Thursday, June 14, 2007

from Call Me Ish:

You can approach BIG America and spread yourself like a pancake, sing her stretch as Whitman did, be puffed up as we are over PRODUCTION. It's easy. THE AMERICAN WAY. Soft Turn out paper cups, lies flat on the brush. N.G.

Or recognize that our power is simply QUANTITY. Without considering purpose. That is, so long as we continue to be INGENIOUS about machines, and have the resources.

Or you can take an attitude, the creative vantage. See her as OBJECT in MOTION, something to be shaped, for use. It involves a first act of physics. You can observe POTENTIAL and VELOCITY separately, have to, to measure THE THING. You get approximate results. They are usable enough if you include the Uncertainty Principle, Heisenberg's law that you learn the speed at the cost of exact knowledge of the energy and the energy at the loss of exact knowledge of the speed.
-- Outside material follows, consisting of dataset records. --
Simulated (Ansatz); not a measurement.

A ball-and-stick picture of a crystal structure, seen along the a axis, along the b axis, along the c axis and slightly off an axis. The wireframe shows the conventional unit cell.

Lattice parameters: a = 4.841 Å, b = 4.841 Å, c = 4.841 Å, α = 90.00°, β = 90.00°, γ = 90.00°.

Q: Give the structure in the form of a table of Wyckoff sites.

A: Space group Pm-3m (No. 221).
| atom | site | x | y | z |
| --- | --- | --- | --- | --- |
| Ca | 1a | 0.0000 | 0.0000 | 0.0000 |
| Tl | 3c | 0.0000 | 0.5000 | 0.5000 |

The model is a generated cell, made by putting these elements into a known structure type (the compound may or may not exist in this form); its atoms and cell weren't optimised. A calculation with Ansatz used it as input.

I think this is wickedly wise stuff. doesn't that 3rd paragraph sound like a disquisition on language? America, that thing beyond country, is a language, as well as an implement. it is a political unit, of course, even as it slops over boundaries. but stop not there. you maybe heard of the investment turbine, the BRIC countries (Brazil, Russia, India, China). bursting at the seams with the new working monster. not talking just poli sci or economics. here is language caught in people, or vice versa. a language of usage, and a usage of language. think of the recent examples in poetry. LANGUAGE poetry, which is so consciously political in its self-regard. or flarf, which is consciously apolitical it its sources. apolitical doesn't exist, of course, so naturally we have a cognitive intensity of concern in flarf's welcoming of the so-called inappropriate. I throw these out as examples of the merrie making to be confronted. I mean I go back to Olson, who I have been reading for 35 years. and he goes back to Melville. and Melville goes back. the news aint old, and it has something to do with how poetry aint a knick knack. it aint. it don't gotta be fraught with laboured points, but certainly it seems to live stronger in a confrontation of essential speech and action. love America? hate it? what's the point? sure there are American acts you can point to, either way, but the more majestic problem is the machine itself, and how it construes us. and by us, I mean every which person, creature, plant or entity humbled on this orb. how do we contain any of this in speech? how does speech become action? no doubt I'm way beyond myself here, but I just want to maintain that Olson aint ready for the back shelf, so far as I can see. and Moby Dick continues as a new and vital puzzlement.